I know we have all written the post. You know which post I am talking about. The post about the terrible things people say to those who are suffering through infertility or loss. There are particular phrases or sayings that cut us all to the quick, and many times we are left wondering how anyone could think that was a helpful, kind, or even acceptable thing to say to someone who is going through what we are enduring. But there is one that really upsets me and makes me angry, although I never really understood why it affects me the way it does.

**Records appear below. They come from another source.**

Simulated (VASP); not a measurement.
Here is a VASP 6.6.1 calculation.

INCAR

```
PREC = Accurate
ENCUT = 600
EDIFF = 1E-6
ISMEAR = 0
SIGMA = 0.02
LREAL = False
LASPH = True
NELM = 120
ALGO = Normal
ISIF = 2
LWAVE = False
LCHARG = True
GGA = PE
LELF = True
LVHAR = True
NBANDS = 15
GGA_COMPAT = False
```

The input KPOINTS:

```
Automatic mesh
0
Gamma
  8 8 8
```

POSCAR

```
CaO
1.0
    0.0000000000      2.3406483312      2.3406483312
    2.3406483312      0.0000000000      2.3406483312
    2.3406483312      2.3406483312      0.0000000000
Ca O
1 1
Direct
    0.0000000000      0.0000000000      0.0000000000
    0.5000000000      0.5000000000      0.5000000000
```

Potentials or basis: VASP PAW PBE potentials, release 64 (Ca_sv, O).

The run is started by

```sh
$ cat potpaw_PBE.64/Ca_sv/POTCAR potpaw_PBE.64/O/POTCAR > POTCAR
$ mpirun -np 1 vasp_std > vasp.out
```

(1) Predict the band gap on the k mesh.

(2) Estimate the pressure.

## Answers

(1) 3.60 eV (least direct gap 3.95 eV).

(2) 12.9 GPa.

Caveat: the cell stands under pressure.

Oftentimes, well-meaning people will tell me about their friend, mother, grandmother, sister, cousin, etc. who has had a miscarriage, but now they have healthy children. Sometimes the person is speaking about her own story, telling me about how she was able to get pregnant and carry to term after a loss. You would think that I would find this encouraging, and I would receive hope about how I could potentially be telling the same story down the road. But I think I finally understand why this bothers me so much. Almost every time I tell someone about my losses, I am not looking for hope that I will give birth to a child or encouragement that I will one day be a mother.
I’m already a mother.
When I talk about my miscarriages, I am looking for someone to acknowledge my grief and what I have lost. I want someone to understand that I am not solely mourning the fact that we can’t seem to have children right now. It isn’t only about my fertility issues and whether or not I will carry to term and give birth one day. It is about my children. All three of them. It feels like the whole world wants me to just write them off and try again. Like they don’t count. I don’t care how far along I was–you become a parent the moment that second line appears. I have loved them, prayed for them, talked to them, imagined their futures, made plans. I didn’t get to hold them in my my arms, but I sure as hell held them in my heart. I want people to understand that. How do I make them understand that?